Hamilton musician’s songs get new life 45 years later

Credit: DaytonDailyNews

It’s been a whirlwind few months for Hamilton native John Hurd, whose single, “Tragedy,” was discovered 45 years after he and his band, The Revised Brotherhood, recorded it while he was a senior at Badin High School.

Tobias Kirmayer, founder of the small, independent German label, Tramp Records, tracked Hurd down earlier this year, and put the song, and its B-side, "Those Things," on a two-disc compilation of little-known American psychedelic funk and soul bands called "Down & Wired." It is available in album, CD and electronic formats, with Hurd's music also available on 45-rpm records.
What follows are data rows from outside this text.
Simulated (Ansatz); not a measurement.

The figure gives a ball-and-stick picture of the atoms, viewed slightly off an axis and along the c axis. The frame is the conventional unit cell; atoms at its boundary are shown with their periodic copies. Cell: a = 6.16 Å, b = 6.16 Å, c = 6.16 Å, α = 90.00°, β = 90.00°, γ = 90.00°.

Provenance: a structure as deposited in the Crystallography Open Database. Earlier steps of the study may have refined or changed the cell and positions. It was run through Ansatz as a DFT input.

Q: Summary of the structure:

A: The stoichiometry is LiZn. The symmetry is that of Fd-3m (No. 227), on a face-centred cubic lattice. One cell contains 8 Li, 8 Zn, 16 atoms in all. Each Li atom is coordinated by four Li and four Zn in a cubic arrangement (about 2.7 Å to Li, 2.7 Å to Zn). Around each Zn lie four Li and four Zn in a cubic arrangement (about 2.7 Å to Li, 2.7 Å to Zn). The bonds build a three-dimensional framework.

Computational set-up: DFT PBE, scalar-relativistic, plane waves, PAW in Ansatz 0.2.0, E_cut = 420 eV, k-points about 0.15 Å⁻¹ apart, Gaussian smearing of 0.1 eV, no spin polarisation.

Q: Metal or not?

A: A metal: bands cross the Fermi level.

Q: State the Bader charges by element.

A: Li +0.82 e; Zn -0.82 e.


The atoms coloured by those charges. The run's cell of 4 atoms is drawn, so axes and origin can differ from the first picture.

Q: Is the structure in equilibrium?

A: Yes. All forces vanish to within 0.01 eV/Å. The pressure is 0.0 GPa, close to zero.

“If they want it right away, they can just go to iTunes, and look up Revised Brotherhood, and there will be a picture of my record,” Hurd said. “They can choose between “Tragedy” and “Those Things.” I think “Down & Wired” is there, too, if they want all these other bands.”

“And there’s some seriously great bands from America on this thing,” Hurd said.

Hurd is particularly impressed with Dirty Martha’s version of The Zombies’ “She’s Not There.”

Meanwhile, Hurd, whose father was a jazz trumpeter, and who learned guitar and some organ from the late Hamilton guitar prodigy Roger Troutman is also assembling a band to record an updated version of “Tragedy.”

Hurd, who was a music minister for seven years at St. Paul Church in Hamilton’s Second Ward, also hopes to perform live in Hamilton next year.

“It’s a weird trip,” he said with a smile. “It’s been fun. So many people get joy out of some music getting discovered. It makes people float on air, in Hamilton and Miami University (where he works in housing and dining).”

Hurd’s discovery 4½ decades after the recording amazes him, because, “most people go out and they try to get somebody to hear them.” But in this case, Kirmayer happened upon his record, of which only 100 copies were made, and then successfully tracked down, from across the Atlantic Ocean, the “J. Hurd” who was listed on the record as the writer of the songs.

Kirmayer describes the compilation this way: “The album focuses on raw funky-soul music with a psychedelic touch. Fans of Sly & the Family Stone or The Voices of East Harlem may like it.”

Kirmayer says few people in Germany and Europe seem interested in the works of James Brown and soul music of the 1960s and 70s, “despite the fact that they laid the ground for the nowadays billion-dollar industry of R&B and Hip Hop artists.”

But, “I am still fascinated by the music which was created by those bands and which is equally as great as those of well-known artists,” he said, via email. “All I do is to try to help that it does not get lost in the digital world of the 21st century.”

“To be discovered because someone was listening and says, ‘I want to put that out again,’ is amazing,” Hurd said. Through Internet searches, he has learned his music is being sold by outlets in Italy, Poland, Portugal, England and Germany.